It does not scale for fine-grained tasks because of lock contention
It’s not NUMA-aware
As you might know, a lot of schedulers for task parallelism have been proposed even in these days. And I guess there is no “best” scheduler and there are always trade-offs. In some cases, work stealing schedulers would perform better.
My proposal is to make an abstraction to customize the scheduling policy in Julia, and to make it possible to publish user-defined schedulers as packages, so that users can choose the “best” scheduler for their own purpose.
This is wrong. The current implementation of PARTR may be sub-optimal for very small work-units because of the overhead of creating tasks and assigning them to workers, but those are both O(1) or O(nworker) things. Claims (in the quoted issue) that trouble scaling to large problems, seen in some other model, applies here are empty without data or analysis. Even the quoted issue acknowledges that lock contention is irrelevant here. PARTR is designed to encourage data-locality, so why should NUMA be an issue?

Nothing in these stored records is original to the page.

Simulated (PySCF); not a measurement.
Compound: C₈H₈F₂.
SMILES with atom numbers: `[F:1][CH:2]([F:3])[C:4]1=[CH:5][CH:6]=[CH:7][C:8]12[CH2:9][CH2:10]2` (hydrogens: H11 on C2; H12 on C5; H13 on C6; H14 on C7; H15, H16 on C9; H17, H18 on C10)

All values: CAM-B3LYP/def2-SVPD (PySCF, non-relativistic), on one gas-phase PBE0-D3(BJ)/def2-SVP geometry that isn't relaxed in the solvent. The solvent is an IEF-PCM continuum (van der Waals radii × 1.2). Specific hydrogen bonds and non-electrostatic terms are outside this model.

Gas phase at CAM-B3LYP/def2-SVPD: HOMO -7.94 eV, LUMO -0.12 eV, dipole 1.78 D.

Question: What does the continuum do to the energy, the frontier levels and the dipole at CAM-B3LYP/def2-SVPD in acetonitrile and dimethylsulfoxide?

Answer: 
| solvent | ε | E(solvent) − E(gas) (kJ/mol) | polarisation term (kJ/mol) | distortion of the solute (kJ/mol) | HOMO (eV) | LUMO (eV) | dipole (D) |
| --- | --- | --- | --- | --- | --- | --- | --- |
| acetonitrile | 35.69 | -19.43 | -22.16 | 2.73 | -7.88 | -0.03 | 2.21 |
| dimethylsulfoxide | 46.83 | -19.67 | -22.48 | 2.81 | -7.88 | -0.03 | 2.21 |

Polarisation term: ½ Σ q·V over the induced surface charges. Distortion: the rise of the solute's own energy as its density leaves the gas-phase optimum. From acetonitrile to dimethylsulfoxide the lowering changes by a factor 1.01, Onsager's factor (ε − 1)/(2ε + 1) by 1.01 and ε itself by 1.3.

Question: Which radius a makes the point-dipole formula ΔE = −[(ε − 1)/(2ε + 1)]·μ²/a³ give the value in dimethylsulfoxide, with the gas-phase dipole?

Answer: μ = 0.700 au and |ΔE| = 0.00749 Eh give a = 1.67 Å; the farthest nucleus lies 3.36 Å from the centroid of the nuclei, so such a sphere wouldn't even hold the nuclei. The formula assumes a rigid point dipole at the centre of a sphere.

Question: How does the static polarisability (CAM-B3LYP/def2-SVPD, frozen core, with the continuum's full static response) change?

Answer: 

To end on a more positive note, variant schedulers are indeed desirable, and since @tkf is actively exploring their potential uses, his topic suggestions are golden.
I missed the point that the lock contention issue should be addressed by MultiQueues. I suspected that PDF scheduling had some scaling issue on large scale (like ~100 cores) because of its centralized nature, but I cannot say anymore unless I actually measure its preformance. I’ll take it back.
Because PARTR is designed so that workers execute close tasks in a depth-first manner, and thus they tend to touch close data at the same time. That’s why it has good data locality on UMA machines, but sharing the same working set among NUMA nodes is not a good idea. It will increase remote memory accesses, which causes performance degradation. In HPC, It’s considered a good practice to have distinct set of data on NUMA nodes to avoid remote accesses.
Here’s a video of a swift for tensorflow design meeting for parallel abstractions that touches on a protocol for custom schedulers, parallel iterators for data pipelines (@tkf might be interested in that) and related things. Has some interesting ideas
Regarding NUMA, I should have elaborated (or maybe just exposed more naivete): a thread scheduler naturally works for shared memory, so why isn’t NUMA (i.e., poorly shared memory) better handled at the application level, by separate processes which the operating system should put on separate sockets? It seems that the problem-and-system-specific numbers for NUMA allocation would be readily available to the application but not to a general-purpose scheduler.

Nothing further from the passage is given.